Hi,
I've made a small kernel in GCN ASM and decided to launch it with 167million workitems. WorkGroupSize is 256. I calculate the 0 base global_id value as simple as GID = USER_SGPR*256+V0. And just noticed that the value of the USER_SGPR reg (S12 at the moment) can not exceed 16384, and it is AND-ed, so it basically repeats every GID values from 0 to 4million 40 times. I counted the distinct gid values with buffer_atomic_add.
My question is this: Is there a 14 bit limit on the USER_SGPR value? And if so, what's the proper way to get the higher bits?
I don't think I ran this problem in the past, so maybe it's a new/altered functionality. Or maybe it is related to the largest texture size in 1 dimension.

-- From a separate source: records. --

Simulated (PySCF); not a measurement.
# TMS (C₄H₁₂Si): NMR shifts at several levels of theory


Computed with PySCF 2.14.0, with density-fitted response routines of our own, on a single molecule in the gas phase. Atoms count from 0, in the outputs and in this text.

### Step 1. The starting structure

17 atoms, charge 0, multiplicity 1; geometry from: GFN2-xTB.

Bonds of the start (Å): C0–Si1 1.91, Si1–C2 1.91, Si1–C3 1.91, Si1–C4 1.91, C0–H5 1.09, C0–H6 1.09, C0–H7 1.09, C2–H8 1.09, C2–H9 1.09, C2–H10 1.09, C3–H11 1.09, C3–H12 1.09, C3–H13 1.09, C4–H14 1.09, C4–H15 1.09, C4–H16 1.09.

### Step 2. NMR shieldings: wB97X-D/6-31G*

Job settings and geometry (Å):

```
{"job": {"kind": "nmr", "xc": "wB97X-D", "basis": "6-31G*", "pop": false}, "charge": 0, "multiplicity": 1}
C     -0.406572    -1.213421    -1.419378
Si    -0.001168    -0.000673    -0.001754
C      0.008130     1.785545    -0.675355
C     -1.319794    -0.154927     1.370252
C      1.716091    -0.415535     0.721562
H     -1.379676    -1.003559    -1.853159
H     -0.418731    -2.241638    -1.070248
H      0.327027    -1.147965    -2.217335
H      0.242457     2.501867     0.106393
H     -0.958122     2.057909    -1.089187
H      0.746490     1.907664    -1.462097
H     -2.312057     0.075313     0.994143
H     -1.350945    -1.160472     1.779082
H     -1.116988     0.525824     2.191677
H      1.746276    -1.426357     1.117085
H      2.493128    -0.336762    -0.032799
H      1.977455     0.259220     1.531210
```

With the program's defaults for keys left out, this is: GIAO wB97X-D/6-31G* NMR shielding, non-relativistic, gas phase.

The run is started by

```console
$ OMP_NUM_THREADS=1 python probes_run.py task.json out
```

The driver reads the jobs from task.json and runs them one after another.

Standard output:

I'm trying to use the simplest header as possible:
__kernel __attribute__((reqd_work_group_size(256,1,1))) void main(__global uint* a) { a[0]=a[0]%10; }
It gives only 2 user elements: IMM_UAV 12, s[4:7]; IMM_CONST_BUFFER 1, s[8:11]; With USER_SGPR = 12
I initialize the kernel like this:
s_buffer_load_dword s0, s[8:11], 0x00 //buffer base offset
s_or_b32 s5, s5, $40000 //set resource record size
s_mul_i32 s1, s12, 256 //!!!!!!!!!!!!!!!!!!!!!!! s12 is ANDed with 16383, but don't know why
s_waitcnt lgkmcnt(0)
s_add_u32 s4, s4, s0 \ s_addc_u32 s5 ,s5, 0 //s[4:7] = buffer, add base offset to resource
v_add_i32 v1, vcc, s1, v0 //!!!!!!!!!!!!!!!!!!!!!!! So, the calculated 0based GID can't exceed 4194304 (=WorkGroupSize*16384)
alias UAV=s[4:7], LID=v0, GID=v1
I'm using: HD7770 Cape Verde, Cat 14.12
Thank you!